Reputation: 75
So I've been trying to come with a regex that separates these kinds of strings: A100
, A-100
, A1-100
, A1_100
, A1A100
, "A-100"
, and many other examples.
The strings exclusively "end" with only numbers, and I say "end" because they can be in quotations, and technically it's not the end of the string, it's a word boundary though.
What I need is to get both things, whatever is behind only numbers and the string containing only numbers, I need to be able to separate them because I might need to do some additions to the only numbers part.
What I've tried is:
At the very start it was easy, A100
was easily separated with something like ([a-zA-Z]+)(\d+)
, but then I needed to separate A_100
, and I need one string that has the A_
and the other the 100
, or if it's A1-100
, I would need A1-
and then the number part 100
.
With many iterations of this problem I ended up with this messy regex:
([a-zA-Z\+\.\?\!_\-\\\d]+[a-zA-Z\+\.\?\!_\-\\]+)(\d+)

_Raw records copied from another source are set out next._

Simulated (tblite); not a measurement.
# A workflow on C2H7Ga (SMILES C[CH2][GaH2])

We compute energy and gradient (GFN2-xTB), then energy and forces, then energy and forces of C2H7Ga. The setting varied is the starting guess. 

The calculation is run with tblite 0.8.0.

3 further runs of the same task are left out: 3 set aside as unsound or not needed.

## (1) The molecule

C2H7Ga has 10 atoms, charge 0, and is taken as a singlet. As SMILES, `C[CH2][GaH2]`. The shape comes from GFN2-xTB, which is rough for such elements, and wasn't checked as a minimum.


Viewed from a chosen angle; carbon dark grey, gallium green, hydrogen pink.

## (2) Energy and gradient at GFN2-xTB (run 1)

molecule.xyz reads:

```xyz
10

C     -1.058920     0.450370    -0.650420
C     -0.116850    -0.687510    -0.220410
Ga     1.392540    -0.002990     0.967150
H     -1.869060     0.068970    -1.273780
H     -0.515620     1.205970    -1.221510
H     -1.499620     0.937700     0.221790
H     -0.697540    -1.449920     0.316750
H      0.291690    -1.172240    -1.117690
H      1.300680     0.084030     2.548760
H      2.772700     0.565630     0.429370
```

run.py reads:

It separates a lot of the stuff I need EXCEPT for the more simple A100, because if the first part of the string has a number in it (like A1A100
) then it needs to have something else but a digit, or else I would just get A1
and A100
. But this is very very messy, and I would rather do something simple like ([^\n])(\d+)
(this obviously doesn't work) and get any string that can contain any character but newlines and then get the string that ends exclusively with numbers.
Tried to implement lookaheads, but I'm not very good with them. ((?=\d+)\d+)
would get me exclusively the number part on A100
but can't for the life of me manage to combine it with any other char string part.
All of this with an implementation that works with C# and .NET. Any guidance?
Upvotes: 2
Views: 193
Reputation: 19661
You may use the following pattern:
\b([A-Za-z]+(?:[A-Za-z0-9]*[A-Za-z_\-])?)(\d+)\b
Demo.
Details:
\b
- Word boundary.(
- Start of group 1.
[A-Za-z]+
- Match one or more letters.(?:
- Start of a non-capturing group.
[A-Za-z0-9]*
- Match zero or more alphanumeric characters.[A-Za-z_\-]
- Match a single letter, underscore, or hyphen.)?
Close the non-capturing group and make it optional.)
- Close group 1.(\d+)
- Match one or more digits and capture them in group 2.\b
- Word boundary.Note: It's not entirely clear from your question what characters are accepted. This assumes letters, digits, an underscore, and a hyphen. Feel free to add more characters in the appropriate character class if you need to support more.
Upvotes: 4